This was created with intentionality. I forgot to link to Corridor's analysis video: https://youtu.be/ct_7FU-DmfY?t=1413
As they explain this required tons of work to tell the AI what to do. It's sad that in the sibling comment this is marked as lazy.
What do you mean "once people know" - that video just looks like AI slop from the get go.
Much if the value of art is that it links you to everyone else who views it, which is fundamentally diluted by any process that makes art faster than it can be observed. This stays true no matter how high the quality of the fast art making process climbs. Making a sculpture out of toothpicks on the other hand preserves this value by synthesizing the needed scarcity via proof of work, and would do so even if it added nothing aesthetically.
Absolutely. It's the same reason I won't watch woodworking videos that incorporate CNC. I am here for the craftsmanship, not just the end result.

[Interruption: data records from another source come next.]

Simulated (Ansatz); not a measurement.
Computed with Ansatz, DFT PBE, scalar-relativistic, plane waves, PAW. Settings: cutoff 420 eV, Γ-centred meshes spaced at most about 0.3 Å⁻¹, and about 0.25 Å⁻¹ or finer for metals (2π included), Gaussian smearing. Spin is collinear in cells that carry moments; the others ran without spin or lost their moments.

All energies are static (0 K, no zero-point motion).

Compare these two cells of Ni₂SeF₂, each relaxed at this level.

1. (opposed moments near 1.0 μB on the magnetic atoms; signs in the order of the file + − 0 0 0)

You would love Pask Makes.
I've noticed this, too, and have likened it to haircuts: If you gave yourself a haircut, you don't say so, because it inevitably opens the door to a level of scrutiny and criticism that it wouldn't otherwise.
People are just going to lie about using AI and honestly that's fine. An even older idiom is that you don't want to see how the sausage gets made. Not if you enjoy sausage.
I don't think it's fine. Don't lie about your work.
Lie was probably the wrong word. Secrecy about how work is done is and has always been normal. Not saying anything at all if you're not obligated to is totally fair and, yes, fine. AI doesn't change that.